Within hours of President Ma’s election two months ago, an interesting story with a few ethical sensitivities caught my eye. The story focused more on the wife of the president-elect than on himself. Now, on the very heels of his inauguration, President Ma has made an announcement that immediately drew dramatic headlines in major Chinese newspapers.

When Ma Ying-jeou was first elected, the media claimed the public was chomping at the bit to know whether the new first lady would still go to work every day as an attorney for Mega International Commercial Bank after her husband’s inauguration. Would Mrs. Ma give up her career in order to settle more smoothly into various social and political expectations as the nation’s first lady?

In those first frenetic days of planning his new administration, the president-elect commented more than once that his wife had always liked “her job,” and that perhaps it was best to leave it to Mrs. Ma to make her own decision about what to do.
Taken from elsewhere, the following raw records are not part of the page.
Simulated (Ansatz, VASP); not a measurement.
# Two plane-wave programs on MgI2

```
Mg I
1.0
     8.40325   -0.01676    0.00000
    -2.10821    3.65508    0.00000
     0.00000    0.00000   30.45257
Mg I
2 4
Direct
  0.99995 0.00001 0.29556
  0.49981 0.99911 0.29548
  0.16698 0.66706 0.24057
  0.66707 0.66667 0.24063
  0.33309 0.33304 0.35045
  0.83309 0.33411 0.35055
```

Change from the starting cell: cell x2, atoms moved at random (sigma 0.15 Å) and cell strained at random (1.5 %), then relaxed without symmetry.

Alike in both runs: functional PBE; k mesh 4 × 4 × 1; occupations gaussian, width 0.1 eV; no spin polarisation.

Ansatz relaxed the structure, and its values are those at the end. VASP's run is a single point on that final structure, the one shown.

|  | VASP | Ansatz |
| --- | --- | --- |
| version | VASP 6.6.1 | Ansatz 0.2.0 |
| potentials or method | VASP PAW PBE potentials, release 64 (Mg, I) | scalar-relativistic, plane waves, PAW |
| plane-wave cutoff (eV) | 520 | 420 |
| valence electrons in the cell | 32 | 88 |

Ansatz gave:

Now the president says that his wife has applied for early retirement. The better, it seems, to devote herself and her energies to projects more traditionally suitable (is that the right phrase?) for a first lady than proffering advice on sensitive legal questions in the volatile world of high finance.

Mrs. Ma’s retirement brings a sigh of relief to ethics teachers and others in the country who might have feared her continued presence in banking would have made the new administration an easy target for charges of conflict of interest, influence-peddling, or other sorts of iffy entanglements.

The Chinese United Daily News says a beloved uncle and older sister of the president will be also be stepping aside from their business-related positions.

After observing the barrage of accusations of corruption against the former first lady and her husband, it is, well, reassuring to note the new president’s desire to protect that pristine image of his.

At the same time, the “feminist” in me feels just a little sad that so many in our society appear to have assumed that Mrs. Ma would (of course!) surrender her right to a lucrative and satisfying career and become, in the blink of an eye, a whole-hearted and full-time appendage to her husband’s career.

Another phenomenon related to this question of assumptions about women also arises. Soon after Mr. Ma’s election, some in the media began to refer to the new first lady by an English first name. It was “Christine” this and “Christine” that for a week or so. I don’t know about you, but I cringed every time I saw that type of familiarity.